This sparked speculation on Monday that the Five Star Movement, currently the number one party in Italy, may be losing traction ahead of the next general election, to be held at or before the end of the current legislature, in spring 2018.

The debacle of the Five Stars, who lost ground across the board and failed to make the runoffs in every major city in which they ran, breathed new life into both the center-left and center-right of the political spectrum in Italy.

"Over the past few years, the Five Stars have consistently come second and at times even first in opinion polls and elections alike," said Matteo Ricci, a leading figure from the ruling center-left Democratic Party.

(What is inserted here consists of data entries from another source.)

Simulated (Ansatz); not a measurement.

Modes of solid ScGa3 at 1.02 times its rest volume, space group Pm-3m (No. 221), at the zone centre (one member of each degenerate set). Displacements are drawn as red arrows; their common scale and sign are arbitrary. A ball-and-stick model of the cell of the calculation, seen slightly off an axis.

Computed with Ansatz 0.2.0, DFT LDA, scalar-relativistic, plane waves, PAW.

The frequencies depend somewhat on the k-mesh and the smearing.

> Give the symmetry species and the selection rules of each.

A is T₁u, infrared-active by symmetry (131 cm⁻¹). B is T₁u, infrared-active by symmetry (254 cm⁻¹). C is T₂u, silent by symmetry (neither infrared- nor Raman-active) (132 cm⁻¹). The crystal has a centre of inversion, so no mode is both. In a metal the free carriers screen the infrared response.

According to recent opinion polls published on the TermometroPolitico (Political Thermometer) website, 30.1 percent of respondents favored the Five Star Movement, 26.1 percent opted for the Democratic Party, 13.2 percent liked Silvio Berlusconi's center-right Forza Italia, and 12.9 percent supported the rightwing, anti-immigrant Northern League.

Speaking in a televised morning news roundup on the party website, Ricci pointed out that "we've been in a tripolar framework for a while, and seeing the Five Stars collapse in every city in this way is surely the political takeaway from (Sunday's) election."

He ascribed this defeat to the "daily incapacity" of Rome Mayor Virginia Raggi, whose administration has been plagued by scandals and resignations since day one of her tenure, and of Mayor Chiara Appendino in Turin, where over 1,000 people were wounded in a stampede during a public screening of the UEFA Champions League Final on June 3.

While Italian media headlines unanimously spoke of the Five Star "defeat", "failure", and "flop", its leader, comedian Beppe Grillo, chose to see victory where others saw a fiasco.

"We have grown in all the cities in which we ran," Grillo wrote on his blog, which is where the Five Star Movement conducts its political business. These results point to a slow but inexorable growth," Grillo wrote.

A former Five Star member begged to differ.

The Movement is "incapable of self-criticism" and Grillo's justifications for the debacle are "outside the bounds of reality", said Federico Pizzarotti, the incumbent mayor of the northern city of Parma.

In 2012, Pizzarotti was the first Five Star candidate to conquer a provincial capital. Grillo suspended him in 2016 when he was probed for abuse of office. Pizzarotti was cleared, and left the Movement that same year.

In Grillo's native city of Genoa, a center-right coalition of the Northern League and Forza Italia garnered 36.34 percent of the vote, against just over 32 percent for a center-left alliance led by the Democratic Party and 17.47 percent for the Five Star Movement.

Northern League chief Matteo Salvini told public broadcaster RAI News24 that the real loser in Sunday's election was not Grillo, but the Democratic Party led by former premier Matteo Renzi.

"The Democratic Party is the big loser here," Salvini said. "Renzi has lost millions of votes along the way and dozens of mayors -- he treats Italians like sheep."

The turnout on Sunday was 60.07 percent of 9.2 million voters in 1,004 municipalities from North to South, according to Interior Ministry figures.

A runoff vote is to be held on June 25.